Maisel’s photos of Los Angeles are haunting. When I look at them I’m both mesmerized and simultaneously sinking inside. I loved so many things about living in L.A. (the diversity, the people, the food), but there were other things that deeply disturbed me and contributed to my misery.

I don’t remember a day of living in L.A. when I didn’t feel trapped and implicated, when I wasn’t engulfed in noise, pollution and over-consumption. I was weighted with an enormous guilt for the near decade I was there – always thinking of the environmental destruction: the driving, the water consumption where there is none, the city sucking the life and resources from elsewhere to support its overgrowth.
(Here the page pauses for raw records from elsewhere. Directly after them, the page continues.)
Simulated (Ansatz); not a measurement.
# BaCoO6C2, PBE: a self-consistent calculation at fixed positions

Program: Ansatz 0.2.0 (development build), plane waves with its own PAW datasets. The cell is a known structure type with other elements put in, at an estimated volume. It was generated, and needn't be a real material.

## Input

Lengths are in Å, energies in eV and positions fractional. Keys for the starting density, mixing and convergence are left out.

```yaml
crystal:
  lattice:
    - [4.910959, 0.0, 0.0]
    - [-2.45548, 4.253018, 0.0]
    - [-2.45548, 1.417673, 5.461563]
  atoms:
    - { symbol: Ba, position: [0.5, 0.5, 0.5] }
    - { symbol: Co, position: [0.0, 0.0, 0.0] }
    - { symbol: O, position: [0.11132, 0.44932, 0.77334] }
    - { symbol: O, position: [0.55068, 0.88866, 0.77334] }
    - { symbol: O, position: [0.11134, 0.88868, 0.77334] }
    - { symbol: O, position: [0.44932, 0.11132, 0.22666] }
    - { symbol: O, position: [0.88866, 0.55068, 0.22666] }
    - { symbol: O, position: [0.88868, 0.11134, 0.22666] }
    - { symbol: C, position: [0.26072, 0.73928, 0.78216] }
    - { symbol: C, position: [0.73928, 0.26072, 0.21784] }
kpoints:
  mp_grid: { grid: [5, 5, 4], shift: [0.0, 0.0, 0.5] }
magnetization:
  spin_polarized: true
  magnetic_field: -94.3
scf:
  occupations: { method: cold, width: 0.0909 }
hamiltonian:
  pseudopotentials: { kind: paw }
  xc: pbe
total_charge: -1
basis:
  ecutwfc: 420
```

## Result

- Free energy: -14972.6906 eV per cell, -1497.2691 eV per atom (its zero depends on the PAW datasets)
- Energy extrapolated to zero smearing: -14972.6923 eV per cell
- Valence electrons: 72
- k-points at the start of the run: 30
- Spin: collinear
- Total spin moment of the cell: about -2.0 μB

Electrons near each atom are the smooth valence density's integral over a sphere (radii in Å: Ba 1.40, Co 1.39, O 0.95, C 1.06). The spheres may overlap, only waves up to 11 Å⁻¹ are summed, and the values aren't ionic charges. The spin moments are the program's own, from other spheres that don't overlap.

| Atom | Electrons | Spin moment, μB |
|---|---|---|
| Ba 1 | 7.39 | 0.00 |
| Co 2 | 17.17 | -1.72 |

This is why Frank and I were so eager to leave. So whenever we begin to feel nostalgic for L.A., we have these images to remind us of why we left… which makes me think that, as cultural and historical documents, they’re already embedded with a future potentiality for viewers to feel both loss for the great project, regret for even pursuing it and resignation that it could have been no other way.

But of course, the consumption and environmental destruction are not limited to L.A., and a lot of what I associate with L.A., SUVs in particular, were less to do with place than time. What was happening on a grand scale in L.A. was happening in sprawling suburbs across the country. There seems to have been a consumption explosion that just happened to coincide with our years in L.A. It’s not just L.A. – the entire U.S. is caught up in the all-consuming destruction. We are all implicated.

I wonder about those North Americans who haven’t had their consciousness raised through lived experience in a place like L.A. where the reality is visible and undeniable – will they continue to ignore the seriousness of the problems because it’s not in their face every day? Does the whole landscape and climate have to transform into versions of Los Angeles before we stop and take notice? And if we can’t even take notice, what has to happen before we take action? I say this because at least in a place like L.A., there is a discourse about the problems (because they are so obvious and difficult to ignore) and activism on a grand scale to meet the grand scale of the destruction. At the same time, many Angelenos adopt a complicit resignation because of the enormity of the situation and recognize their individual powerlessness to effect change on the scale necessary. The problems are deep and structural and bigger than any one of us.

Below are some quotes from David Maisel that I pulled from this interview where he discusses the Salt Lake images and sublime beauty:

…I think there’s also a twinned process of seduction and betrayal involved- a viewer might be seduced by the colors and forms of these images, and then, in a sense, betrayed once knowledge of the subject becomes clear. It parallels the way we are seduced, and ultimately betrayed, by a certain level of consumerism that exacts such tolls on the environment. Yes, I want my SUV and my wide-screen TV and… oops! There goes the ozone layer! Imagine that!

…I’m motivated by the notion of discovering and revealing sites that might otherwise remain unknown or unseen- be they clear-cut logging sites, strip mines, cyanide leaching fields, etc. My photographs of these sites are intended to be reflective of some sort of internal, psychological state as much as they are documents of a particular site. And, I consider myself a visual artist first and foremost- as opposed, perhaps, to a photojournalist or a documentarian. I'm most interested in making images that have a kind of depth-charge, that have a certain poetic or metaphoric impact visually.

…Beauty has been seen as problematic for the visual arts in general because we no longer trust beauty as a serious means of investigation. But it can be. Beauty wedges into artistic space a structure for continuously imagining what we do not yet know or understand. For an object or an image to possess beauty does not mean that it is empty of meaning or shallow. In fact, beauty can be incendiary. It can be subversive. It can make us cringe.